ANALYSIS-Brazil scandals corrode democracy, growth
Apr 23, 2009 13:22 EST
* Majority of Brazilians wants Congress closed
* Corrupt, inefficient Congress hamstrings economy
* Pressure mounts for sweeping political reform
By Raymond Colitt
BRASILIA (Reuters) - Political scandals are so common in Brazil that many Brazilians have grown not to expect much from lawmakers.
But the petty scams uncovered in Congress in recent weeks have been met with a public uproar, resurrecting calls for electoral reforms while also exposing latent political risks that hold back Latin America's largest economy.
Scores of legislators admitted to using taxpayer money to bankroll air fares for relatives, pay phantom employees and even household servants. One senator's daughter spent 14,000 reais ($6,306) using his official cell phone while on vacation.
Some congressmen sold their quota of congressional postal services and airline tickets, one of which was unknowingly bought by the head of the supreme court.
The shenanigans are the latest in a long laundry list of shady behavior by public officials in Brazil and struck a chord with an electorate increasingly fed up with a Congress that appears detached from reality.
They also highlighted the challenges that Brazil faces to forge a more transparent political culture, a task that has eluded President Luiz Inacio Lula da Silva, whose government has been dogged by a series of corruption scandals.
"Brazilian society is stupefied by the discovery that its representatives in the National Congress have lost all sense of moral sensibility," the O Estado de S.Paulo newspaper said in a recent editorial.
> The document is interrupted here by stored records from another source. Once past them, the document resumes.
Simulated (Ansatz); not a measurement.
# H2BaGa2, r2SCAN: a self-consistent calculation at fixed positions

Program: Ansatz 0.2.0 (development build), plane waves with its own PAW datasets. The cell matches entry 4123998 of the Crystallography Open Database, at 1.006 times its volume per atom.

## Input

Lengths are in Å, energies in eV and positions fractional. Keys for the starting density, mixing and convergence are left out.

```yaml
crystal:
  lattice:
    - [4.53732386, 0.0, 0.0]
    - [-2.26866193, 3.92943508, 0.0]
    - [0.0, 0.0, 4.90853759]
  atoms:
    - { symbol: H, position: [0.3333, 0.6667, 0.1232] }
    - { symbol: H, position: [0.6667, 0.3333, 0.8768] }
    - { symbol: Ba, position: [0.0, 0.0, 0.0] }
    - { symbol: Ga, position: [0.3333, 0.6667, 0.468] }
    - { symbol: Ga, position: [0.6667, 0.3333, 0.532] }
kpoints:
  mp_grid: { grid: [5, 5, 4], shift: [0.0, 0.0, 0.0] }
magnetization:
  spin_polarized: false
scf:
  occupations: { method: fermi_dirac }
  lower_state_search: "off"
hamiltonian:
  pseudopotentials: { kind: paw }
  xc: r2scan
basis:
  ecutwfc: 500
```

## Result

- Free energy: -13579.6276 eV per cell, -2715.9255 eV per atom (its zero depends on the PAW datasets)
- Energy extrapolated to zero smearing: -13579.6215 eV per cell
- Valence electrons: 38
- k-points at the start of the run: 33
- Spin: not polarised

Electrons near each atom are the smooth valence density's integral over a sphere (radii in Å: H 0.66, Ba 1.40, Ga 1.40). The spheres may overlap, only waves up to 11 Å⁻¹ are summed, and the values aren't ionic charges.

Polls show less than 1 percent of Brazilians trust Congress and more than half favor closing either or both of its houses, posing a threat to the country's relatively young democracy.
"One of the pillar's of Brazil's democracy is cracked," said Gil Castello Branco, of the anti-corruption group Contas Abertas, or Open Accounts, in the capital Brasilia.
"This is worrying in a country with a long authoritarian past," he added, referring to Brazil's 1964-85 military rule.
POLITICAL RISK
Compared to some of its neighbors, where nationalization and social unrest are prevalent, Brazil looks like a beacon of stability. It won an investment-grade credit rating in 2008 and its economy has grown by around 5 percent annually in recent years.
But Brazil's corruption-plagued legislature is slow and inefficient. Its governing coalition is fragile. Much-needed reforms of costly pension benefits as well as unwieldy tax and labor laws have been stuck for years.
"This reform is not a technical but a political problem," Jorge Gerdau Johannpeter, chairman of Brazilian steelmaker Gerdau, said in reference to a stalled bill that would simplify taxes.
"Regarding labor rights, Brazil is out of touch with the global reality," Gerdau told the Senate last week, adding that Brazil's inefficiencies resurfaced during the global crisis.
In 2005, Lula was pushed to the brink of an impeachment process because his party admitted to illegally raising funds for its own campaigns and that of allied legislators. The opposition claims it was buying votes.
Lula, like his four predecessors since democracy was restored, failed to advance a sweeping political reform he pledged during his 2006 re-election campaign to tighten lax campaign financing rules, increase party discipline, and make elections more representative.
"Pushing Congress on these issues would carry a huge political cost," said political consultant Jose Luciano Dias. "So, he's hostage to that mess in Congress."
Under Brazil's complex electoral laws, voters have little direct representation in Congress, meaning legislators have no specific constituencies that hold them responsible.
A lack of clear campaign financing rules means that legislators frequently bend the rules to pay for campaigns.
"Shadow employees, expenses, perks -- much of that pays back campaigners that got congressmen elected," said Dias.
The latest round of corruption allegations was triggered by disputes between governing parties over lucrative leadership posts, underscoring how fragile Lula's 11-party coalition is.
Under public pressure to get tough on fraud, Congress said Wednesday that spouses, children and designated advisors would no longer be entitled to free airline tickets.
But even legislators say they must go much further to gain the public's confidence and repair Congress' reputation.
"We need to overhaul not only our air travel policy but the whole of politics in our country," said Senator Pedro Simon of the centrist PMDB party, the largest in Lula's coalition.
"Brazil cannot be the land of impunity, where only chicken thieves go to prison."